Christmas train show at US Botanic Garden

Every year, the United States Botanic Garden in Washington, DC, puts on a great Christmas show that features toy trains. These aren’t your average toy trains, like my own set, but large-scale Lionel model trains, made of metal, lit up inside, painted carefully, running on metal tracks. The decor is also special. They put together a different setting to showcase the trains each year, built around a particular theme. The year that I filmed the train show, they’d put together a mountain terrain with tracks hugging the mountainside, going through tunnels inside the mountains, passing by waterfalls and little mountain towns, and crossing long suspended bridges overhead. The video you see below was recorded on December 1, 2007, and you can watch it on Youtube or here.
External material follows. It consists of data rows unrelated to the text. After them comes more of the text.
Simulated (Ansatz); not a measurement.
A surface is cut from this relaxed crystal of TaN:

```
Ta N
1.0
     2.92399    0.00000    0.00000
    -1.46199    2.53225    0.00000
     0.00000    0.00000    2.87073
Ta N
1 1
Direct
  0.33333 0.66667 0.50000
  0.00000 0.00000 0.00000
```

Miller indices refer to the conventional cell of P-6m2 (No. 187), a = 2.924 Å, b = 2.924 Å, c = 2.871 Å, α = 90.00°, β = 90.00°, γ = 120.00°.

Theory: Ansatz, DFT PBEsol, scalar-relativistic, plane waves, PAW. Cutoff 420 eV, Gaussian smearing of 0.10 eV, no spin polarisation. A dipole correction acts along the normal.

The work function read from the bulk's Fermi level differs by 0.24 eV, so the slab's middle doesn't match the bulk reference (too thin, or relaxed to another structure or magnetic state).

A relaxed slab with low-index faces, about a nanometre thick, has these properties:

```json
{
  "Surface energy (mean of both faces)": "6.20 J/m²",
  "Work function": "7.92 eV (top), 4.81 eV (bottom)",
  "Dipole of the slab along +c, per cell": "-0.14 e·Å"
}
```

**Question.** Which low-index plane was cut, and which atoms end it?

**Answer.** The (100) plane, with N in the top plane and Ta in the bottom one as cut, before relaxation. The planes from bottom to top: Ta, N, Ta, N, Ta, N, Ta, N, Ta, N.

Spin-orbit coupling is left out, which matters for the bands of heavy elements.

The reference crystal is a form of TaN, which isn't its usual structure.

This year, the Holiday Magic show runs from November 26, 2009 through January 10th, 2010. If you’re in DC, don’t miss it. It’s held in the Conservatory East Gallery and Garden Court. Here’s what the US Botanic Garden says about this year’s show:

The U.S. Botanic Garden’s National Mall and fanciful garden-train exhibits have become a beloved Washington tradition, and this year we’re serving up even more magic with larger and more amazing displays made of plant-based natural materials. You’ll find an enchanted storybook garden with trains popping in and out of a landscape that now includes Snow White’s cottage and the Owl and the Pussycat’s beautiful pea green boat. Our exhibit of the National Mall landmarks is up to date this season with the Obama children’s swing set and another new addition: the National Museum of the American Indian. Again this year, one of Washington’s largest indoor holiday trees will tower over pools of colorful poinsettias and other holiday plants. The whole family will enjoy the children’s plant hunt, which will take visitors through our collections in search of particularly “magical” plants.